About a month before his election to the U.S. Senate last October, Cory A. Booker arrived at Rider University in New Jersey to greet a group of high school and college-age students who packed a crowded auditorium to hear the candidate speak about his plans to improve the country’s educational system.

“How can we have a democracy in which we create, in a sense, an educational apartheid, where kids born in certain zip codes get great educations and kids born in other zip codes are trapped in schools?” Booker asked the students, sounding more like a sage pragmatist instead of a novice political partisan vying to become the first Black U.S. senator from New Jersey.

It’s that kind of starry-eyed optimism and rhetoric that first catapulted the former mayor of Newark, N.J., to the national stage, where he now seeks to be known as the education senator, much like the late Senator Edward M. Kennedy.
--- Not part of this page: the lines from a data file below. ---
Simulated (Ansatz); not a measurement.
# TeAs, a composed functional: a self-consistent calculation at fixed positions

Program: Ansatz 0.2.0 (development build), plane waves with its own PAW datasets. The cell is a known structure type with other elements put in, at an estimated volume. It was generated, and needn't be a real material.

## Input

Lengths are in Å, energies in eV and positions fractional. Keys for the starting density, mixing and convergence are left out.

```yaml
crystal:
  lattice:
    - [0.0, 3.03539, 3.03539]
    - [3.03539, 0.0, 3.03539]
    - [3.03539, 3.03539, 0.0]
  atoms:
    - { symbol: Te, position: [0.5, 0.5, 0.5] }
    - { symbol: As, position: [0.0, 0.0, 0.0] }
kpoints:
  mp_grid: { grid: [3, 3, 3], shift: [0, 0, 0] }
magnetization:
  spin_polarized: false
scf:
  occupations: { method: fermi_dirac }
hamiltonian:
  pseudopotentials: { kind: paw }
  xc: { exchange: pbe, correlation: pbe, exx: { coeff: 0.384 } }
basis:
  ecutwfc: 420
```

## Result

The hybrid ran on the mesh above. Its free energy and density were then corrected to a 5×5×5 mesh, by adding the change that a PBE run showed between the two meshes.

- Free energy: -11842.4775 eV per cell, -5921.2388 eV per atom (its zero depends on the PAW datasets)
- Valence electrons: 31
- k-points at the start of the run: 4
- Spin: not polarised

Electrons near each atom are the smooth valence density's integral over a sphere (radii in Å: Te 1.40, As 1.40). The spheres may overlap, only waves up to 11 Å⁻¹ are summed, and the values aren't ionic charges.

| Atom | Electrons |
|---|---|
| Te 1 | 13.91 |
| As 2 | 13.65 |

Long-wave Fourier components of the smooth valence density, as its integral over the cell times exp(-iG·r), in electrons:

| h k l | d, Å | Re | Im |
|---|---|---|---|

His fame has kept pundits monitoring his every move, even as they speculate about his political future. Simply put, they want to know if the former Stanford honors student, Yale Law School graduate and Rhodes Scholar has ambitions of someday becoming president of the United States of America.

It’s a fair question, considering Booker’s political trajectory. Some suspect that he may indeed want to someday follow in the footsteps of Barack Obama, who entered the U.S. Senate in 2004 little unknown outside of Illinois but quickly became a formidable candidate for higher office and went on to defeat John McCain, a veteran senator and Vietnam War hero, to win the White House.

But if Booker has political aspirations that stretch beyond the U.S. Senate, he won’t say, at least not now.